Basically, reliance on glibc makes it so a development machine and a production machines have to either be the same glibc version or a production machine has to be newer than a development machine.
??? There is the source code
??? There is the source code
Sorry, what do you mean ?
You can compile yourself the program
I did. I compiled on a RedHat machine and ran on a Synology machine and that was the error.
In the latest version you are using functions that rely on GLIBC library. My RedHat machine has GLIBC 2.28 which becomes the required version of zpaqfranz after it is compiled, however, the Synology machine has GLIBC 2.26 and that's what causes the error.
Sorry, I do not have "real" Synology I tried to find some, without luck, on Synology forum
It doesn't have to be Synology. It just has a Linux OS under the hood.
To test it, you need 2 Linux OS, one newer, one older. 2 versions of Ubuntu will do (or any Linux OS you prefer)
In a command prompt type in /lib64/libc.so.6
and that will give you the version of GLIBC you have on each OS.
Compile zpaqfranz on a newer version and then run it on the older one and you will get that error.
As for Synology, you can run one in a container for testing purposes.
What is the latest version you can run on synology?
Of zpaqfranz ?
59.9 was running fine.
Whatever changes you made in version 60 now require GLIBC library.
I struggle to understand what the problem is. On Synology (arm) I use a statically compiled version. There is no dynamic library (except for downloading from the internet, but no one cares) If you ldd you'll see exactly the same libraries
Our Synology is Intel.
I used the Make file you provided. I can try compiling statically if you could provide the command I need to run.
I ran LD_DEBUG=bindings ./zpaqfranz
and couldn't find anything odd.
I will post if I find anything linked to GLIBC version. Debugging this may take a while.
This is the very last zpaqfranz cross-compiled (on Debian 11) for arm, statically linked running on a physical Annapurna-powered (arm) QNAP NAS
Please try the attached (just a quick workaroud) test_ancient.zip
with
g++ -O3 -DANCIENT zpaqfranz.cpp -o zpaqfranz -static -pthread -s
This is an Intel Synology DSM 7.2 running a Debian-11 (static) compiled latest executable Compiled with nothing odd
g++ -O3 -Dunix zpaqfranz.cpp -pthread -lstdc++ -lm -o zpaqfranz_linux64 -t
Please le me know if this runs on your physical Synology
DSM 7.2 has GLIBC 2.36 which will work fine. I was using it on DSM 7.1 which has GLIBC 2.26.
After running objdump -T zpaqfranz | grep GLIBC
I found what function is causing the issue:
statx()
Version 59.9 doesn't have that function.
Edit:
From further tests that I ran it looks like that statx()

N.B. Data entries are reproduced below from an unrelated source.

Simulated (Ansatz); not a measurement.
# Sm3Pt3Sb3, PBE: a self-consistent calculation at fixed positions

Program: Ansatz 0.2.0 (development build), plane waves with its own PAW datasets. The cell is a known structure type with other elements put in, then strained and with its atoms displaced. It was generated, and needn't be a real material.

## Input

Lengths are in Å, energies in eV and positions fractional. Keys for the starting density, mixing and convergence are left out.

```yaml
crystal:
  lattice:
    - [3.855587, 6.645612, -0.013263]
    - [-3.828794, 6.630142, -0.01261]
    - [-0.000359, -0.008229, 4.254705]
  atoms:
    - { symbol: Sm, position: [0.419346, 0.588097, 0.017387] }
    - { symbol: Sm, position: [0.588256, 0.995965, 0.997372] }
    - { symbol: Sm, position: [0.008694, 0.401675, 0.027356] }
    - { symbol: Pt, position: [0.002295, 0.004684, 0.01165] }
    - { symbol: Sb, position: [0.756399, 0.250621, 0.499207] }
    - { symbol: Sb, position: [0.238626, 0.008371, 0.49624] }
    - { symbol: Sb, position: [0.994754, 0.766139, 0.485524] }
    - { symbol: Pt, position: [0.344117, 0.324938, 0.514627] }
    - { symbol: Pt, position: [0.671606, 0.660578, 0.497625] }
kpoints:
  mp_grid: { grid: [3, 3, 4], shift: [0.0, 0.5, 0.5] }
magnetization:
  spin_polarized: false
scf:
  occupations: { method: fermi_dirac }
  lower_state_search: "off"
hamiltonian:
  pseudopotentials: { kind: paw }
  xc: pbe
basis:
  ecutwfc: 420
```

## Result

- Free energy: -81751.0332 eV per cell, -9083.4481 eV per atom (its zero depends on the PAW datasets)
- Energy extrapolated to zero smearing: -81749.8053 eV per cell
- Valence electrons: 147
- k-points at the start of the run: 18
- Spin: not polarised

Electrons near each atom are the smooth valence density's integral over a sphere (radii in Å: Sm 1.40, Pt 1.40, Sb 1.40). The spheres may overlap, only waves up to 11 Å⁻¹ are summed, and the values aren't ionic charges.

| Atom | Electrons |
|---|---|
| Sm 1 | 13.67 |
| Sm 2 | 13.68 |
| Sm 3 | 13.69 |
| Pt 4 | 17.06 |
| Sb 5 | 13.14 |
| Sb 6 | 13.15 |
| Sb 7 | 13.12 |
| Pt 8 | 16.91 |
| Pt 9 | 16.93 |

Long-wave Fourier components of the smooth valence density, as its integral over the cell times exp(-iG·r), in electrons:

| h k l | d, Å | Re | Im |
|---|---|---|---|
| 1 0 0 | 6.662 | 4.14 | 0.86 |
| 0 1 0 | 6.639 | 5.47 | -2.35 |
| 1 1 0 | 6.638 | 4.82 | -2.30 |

is not present in GLIBC lower than 2.28. This means version 60 won't run on older systems.
This command will give you all GLIBC versions required for an elf executable:
nm --dynamic --undefined-only --with-symbol-versions zpaqfranz | grep GLIBC_2
I will try to explain what happened here.
Basically GLIBC is part of the OS and each distribution version comes with a version of GLIBC which doesn't change.
See here: https://gist.github.com/richardlau/6a01d7829cc33ddab35269dacc127680
For example my RedHat 8 has GLIBC 2.28 and Synology DSM 7.1 has GLIBC 2.26
In order for you to get that error, you would have to compile on Debian 11, but run the file on Debian 9.
So GLIBC is not reverse compatible, meaning you cannot run an app that was compiled with GLIBC 2.28 on any distro where GLIBC < 2.28. Otherwise you get an error as I posed above. One note though, this rule only applies if an app uses GLIBC functions of newer version, otherwise, it would make no difference as with version 59.9 of zpaqfranz which mostly uses GLIBC 2.2.5 and 2.3.
So this issue will come up with any user who has a production system where GLIBC version is lower than the development system. I understand that a lot of users will run zpaqfranz on the same machine where it was compiled, but it is not the case for companies with IT departments or even Devs with a lot of different code.
In any case, the GLIBC issue is not a bug, but by design. I will try to see if I can find a workaround. I think I have code with examples how to force GLIBC to version 2.2.5 (universally compatible with all modern Linux systems, old and new)
Edit:
So I found the code I needed:
__asm__(".symver statx, statx@GLIBC_2.2.5");
However, as stated above, this won't work as statx()
was introduced in GLIBC 2.28.
This is an Intel Synology DSM 7.2 running a Debian-11 (static) compiled latest executable Compiled with nothing odd
g++ -O3 -Dunix zpaqfranz.cpp -pthread -lstdc++ -lm -o zpaqfranz_linux64 -t
Please le me know if this runs on your physical Synology
It doesn't work for the reasons explained above. I get the same error.
NOTE: 60 use a different default archive format, testing is underway, not completed
What does that mean ? Is it still zpaq archive format ?
Would you be able to update version 59.9 to resolve the -test switch ?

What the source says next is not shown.